The system clock behaves … strangely … under VMWare in a guest OS. It tends to run slow, and the amount by which it runs slow varies wildly from day to day. Without a fixed time synchronization source, guests will quickly fall out of synchronization and time-critical mechanisms such as Kerberos will break.
This happens because the guest OS assumes that there is a constant period of time between instructions - ie, it has all of the processor’s attention. The system clock is a high-precision clock maintained by this fact. When you put a guest OS into a virtual environment this goes out the window - the guest no longer has a consistent period of time between instructions, in general this time is longer than expected. Therefore means that individual ticks of the system clock take longer than the fixed (outside) time periods they should, and the system clock runs slow.
So, how do we stop this? Well, one solution is to use a guest-internal NTP client such as W32Time. This is a very bad idea. NTP clients adjust the system clock by slewing (speeding up or slowing down) the clock progressively so they can converge the system clock with NTP time. Since the system clock is running at an unpredictable rate, slewing the clock is a recipe for disaster - it causes the clock to swing to and fro and never stabilize. An unstable clock can cause very strange things to happen.

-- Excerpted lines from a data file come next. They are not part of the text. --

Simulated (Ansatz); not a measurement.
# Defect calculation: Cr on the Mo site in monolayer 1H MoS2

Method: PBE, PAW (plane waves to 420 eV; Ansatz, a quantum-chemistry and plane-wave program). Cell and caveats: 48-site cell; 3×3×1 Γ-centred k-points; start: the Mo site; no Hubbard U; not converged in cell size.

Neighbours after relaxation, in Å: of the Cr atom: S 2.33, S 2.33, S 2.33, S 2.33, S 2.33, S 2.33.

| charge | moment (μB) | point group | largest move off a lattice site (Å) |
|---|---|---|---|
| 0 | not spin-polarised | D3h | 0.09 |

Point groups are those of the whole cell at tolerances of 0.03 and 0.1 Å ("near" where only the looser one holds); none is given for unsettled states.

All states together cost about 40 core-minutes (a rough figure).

We could also just keep setting the time as we need to. This is also a very bad idea. Modern OSes rely on the continuity of time. If you just keep resetting the clock, the system ‘loses time’, and tasks that were supposed to run in the lost time just don’t happen.
The solution is to let VMWare Tools handle the problem, and check the box that lets it synchronize with the host. When you do this, VMWare Tools slews the clock appropriately so it doesn’t break anything, and your time converges as you’d expect. When you do this, you must turn off any other kind of time sync software such as W32Time, otherwise they will fight over the clock and much havoc will ensue.
There are certain times when you must run an NTP time server such as W32Time (such as on a domain controller). How you go about preventing W32Time and VMWare Tools fighting is an issue for another post.